That this moral imperative entails serious formal challenges is evident in the nature and scope of Coetzee’s work. He has written in various genres – realism, autobiography, allegory, metafiction – but always with an awareness of the way each is shadowed by the others. When invited to deliver a lecture, he often prefers to read a piece of fiction rather than make a direct statement. Sections of Elizabeth Costello (2003) were first made public this way, and Coetzee’s 2003 Nobel Lecture took the form of a fictional essay which imagined the life of Robinson Crusoe after his rescue. This process of layering and deflecting, of positioning and repositioning the speaking subject, is less a form of evasiveness than an ongoing interrogation of the means of expression, an attempt to avoid the gaucheries of the confessional mode and find a way to give voice to a deeper truth, however fragmented and battered this truth might turn out to be.
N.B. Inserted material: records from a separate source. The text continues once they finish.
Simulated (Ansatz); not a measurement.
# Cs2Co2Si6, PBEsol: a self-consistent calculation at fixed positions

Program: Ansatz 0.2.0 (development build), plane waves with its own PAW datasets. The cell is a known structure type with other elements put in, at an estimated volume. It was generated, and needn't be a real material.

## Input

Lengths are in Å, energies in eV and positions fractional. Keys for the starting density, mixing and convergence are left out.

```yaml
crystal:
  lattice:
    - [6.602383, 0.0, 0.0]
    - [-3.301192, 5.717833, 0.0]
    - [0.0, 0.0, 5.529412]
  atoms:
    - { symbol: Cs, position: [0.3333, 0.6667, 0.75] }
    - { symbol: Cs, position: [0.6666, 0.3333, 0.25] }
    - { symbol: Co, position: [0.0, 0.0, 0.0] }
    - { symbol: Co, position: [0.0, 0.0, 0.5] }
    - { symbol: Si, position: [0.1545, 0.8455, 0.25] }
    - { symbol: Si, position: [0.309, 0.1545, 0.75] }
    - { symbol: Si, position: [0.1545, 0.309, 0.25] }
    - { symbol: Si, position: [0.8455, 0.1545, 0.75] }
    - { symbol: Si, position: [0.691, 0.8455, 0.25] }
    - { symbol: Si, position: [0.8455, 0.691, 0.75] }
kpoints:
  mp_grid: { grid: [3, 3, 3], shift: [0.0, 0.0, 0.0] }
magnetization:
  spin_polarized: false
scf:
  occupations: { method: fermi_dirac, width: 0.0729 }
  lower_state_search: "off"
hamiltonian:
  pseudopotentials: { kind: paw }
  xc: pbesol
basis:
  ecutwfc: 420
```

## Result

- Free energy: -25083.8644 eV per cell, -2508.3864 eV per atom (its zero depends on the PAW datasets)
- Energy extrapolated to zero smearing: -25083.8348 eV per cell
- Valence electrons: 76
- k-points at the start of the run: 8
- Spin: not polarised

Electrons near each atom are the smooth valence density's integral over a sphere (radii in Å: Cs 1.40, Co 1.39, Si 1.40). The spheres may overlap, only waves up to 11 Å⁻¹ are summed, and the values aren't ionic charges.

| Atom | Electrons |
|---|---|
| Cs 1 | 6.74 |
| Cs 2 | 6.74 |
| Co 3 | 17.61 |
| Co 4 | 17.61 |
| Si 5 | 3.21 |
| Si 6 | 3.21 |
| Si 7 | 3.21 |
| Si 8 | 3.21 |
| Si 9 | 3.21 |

In this context, as Derek Attridge points out in his brief introduction, Inner Workings is of interest partly because it contains occasional writings. It is a collection of ‘more direct compositions’ which might ‘throw light on the often oblique novels’. Its twenty-one essays, most of which were written for the New York Review of Books, are all works of criticism, a criterion that has been strictly applied. The brilliant Nobel Lecture, for example, though it might be considered a ‘literary essay’, is not included; nor is the essay that Coetzee published in Meanjin in 2005, which discussed some of the issues arising from the translation of his own work – an insightful piece which might have complemented Inner Working’s attentive readings of writers in translation.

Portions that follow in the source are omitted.